You don’t need to be an expert on Ukraine and Russia to know that there are four ways in which Vladimir Putin’s war can end – assuming that it doesn’t go nuclear.
The first is with a Ukrainian win, and a return to the status quo of 2014. The second is with a Russian victory, and its conquest of the whole of Ukraine. The third is with a negotiated peace – most a product of military exhausation and outside pressure on both countries for a settlement. This seems the most likely of the three, and is consistent with a drawn-out struggle.
The fourth is a coup and the fall of Putin (which would also be a likely consquence of the first). There has been much talk about about it and no sign of it. Until now.
It’s impossible to know the outcome of the deal between Russia’s leader and Yevgeny Prigozhin, or the degree of support that the latter has among Russia’s balkanished security apparatus. But the Government seems to be bracing itself for Putin’s fall, as does America’s, and it isn’t hard to see why.
For Putin gambled, first, on a quick win in Ukraine and when that didn’t happen, second, on preparing for a long war and hoping that something would turn up – most likely, Donald Trump.
The consequences have been strategically disastrous for Russia. Ukraine has fought heroically and hasn’t folded – thus giving the lie to Putin’s paranoid ideology, buoyed by twisted Christianity, which assumed it isn’t a nation at all, and would collapse at a whiff of gunpowder. Finland has joined NATO and Sweden is applying – the opposite of what fear provoked by the Ukraine adventure was meant to achieve.
A war intended to restore Russia’s virility instead threatens to leave it a Chinese dependency. That’s the sum of the political effect of Putin’s war.

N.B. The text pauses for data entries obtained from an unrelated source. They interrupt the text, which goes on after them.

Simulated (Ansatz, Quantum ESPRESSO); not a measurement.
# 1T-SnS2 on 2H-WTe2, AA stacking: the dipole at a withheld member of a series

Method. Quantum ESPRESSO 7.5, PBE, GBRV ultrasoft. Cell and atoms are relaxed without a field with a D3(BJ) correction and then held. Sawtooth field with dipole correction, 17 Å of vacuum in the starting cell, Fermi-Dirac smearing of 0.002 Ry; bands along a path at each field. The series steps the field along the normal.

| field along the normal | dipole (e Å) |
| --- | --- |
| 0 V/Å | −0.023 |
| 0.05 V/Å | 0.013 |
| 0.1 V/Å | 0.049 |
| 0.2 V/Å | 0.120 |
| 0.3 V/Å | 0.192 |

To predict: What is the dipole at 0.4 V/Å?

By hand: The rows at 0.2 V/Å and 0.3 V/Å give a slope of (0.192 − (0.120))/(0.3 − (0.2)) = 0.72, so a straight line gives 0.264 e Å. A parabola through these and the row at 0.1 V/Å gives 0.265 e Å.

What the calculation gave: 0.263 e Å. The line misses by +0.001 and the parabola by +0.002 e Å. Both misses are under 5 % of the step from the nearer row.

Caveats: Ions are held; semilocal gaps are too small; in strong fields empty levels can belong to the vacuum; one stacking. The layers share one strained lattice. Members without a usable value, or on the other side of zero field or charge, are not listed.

Russia’s economy hasn’t collapsed and it isn’t isolated – so for example, the western powers have failed to get India into their camp. But sanctions have made Russia weaker and the war left it lonelier. It was bad for Putin for his cause to be backed in the UN General Assembly by only Belarus, North Korea, Eritrea, Mali and Syria.
Whatever happens next, the war and this insurrection will surely leave Russia weaker as a player abroad – after years in which Putin looked like a winner everywhere he left his mark, from Chechyna within Russia to civil war-torn Syria.
That has implications in north Africa and the Middle East especially. But a weakening of Russian power abroad would have less impact here in Britian than a collapse of Russian authority at home – or the replacement of Putin himself, since his successor would be less likely to be a western-type liberal than another mafia autocrat, or else a strongman general, or a succession of both types.
Since the war begin, the focus of western politicians and media has been on Ukraine, and little wonder. Britain has taken some 160,000 Ukrainian refugees. Boris Johnson drummed up support for Volodymyr Zelenskyy.
We tend still to see security through the lens of World War Two, and Putin fulfills the classic stereotype of a fanatical tyrant seeking to swallow a smaller neighbour. The strength of Britain’s support for Ukraine may make us an outlier but the principle doesn’t. Ukraine’s quest to join the EU and NATO is now in a better place.
There may not exactly be a Marshall Plan for Ukraine in the event of the war ending, but there will surely be a variant of one. Indeed, our focus on the country may be so intense, unsurprisingly, as to fix our gaze on Ukraine to the exclusion of Russia. This would be a mistake.
It may not be possible for the West to find a solution to the problem of Russia, but seeking to do so should be a strategic aim of British foreign, security and defence policy – given the presence of our armed forces in Eastern Europe and Russia’s capacity to cause havoc in our European backyard.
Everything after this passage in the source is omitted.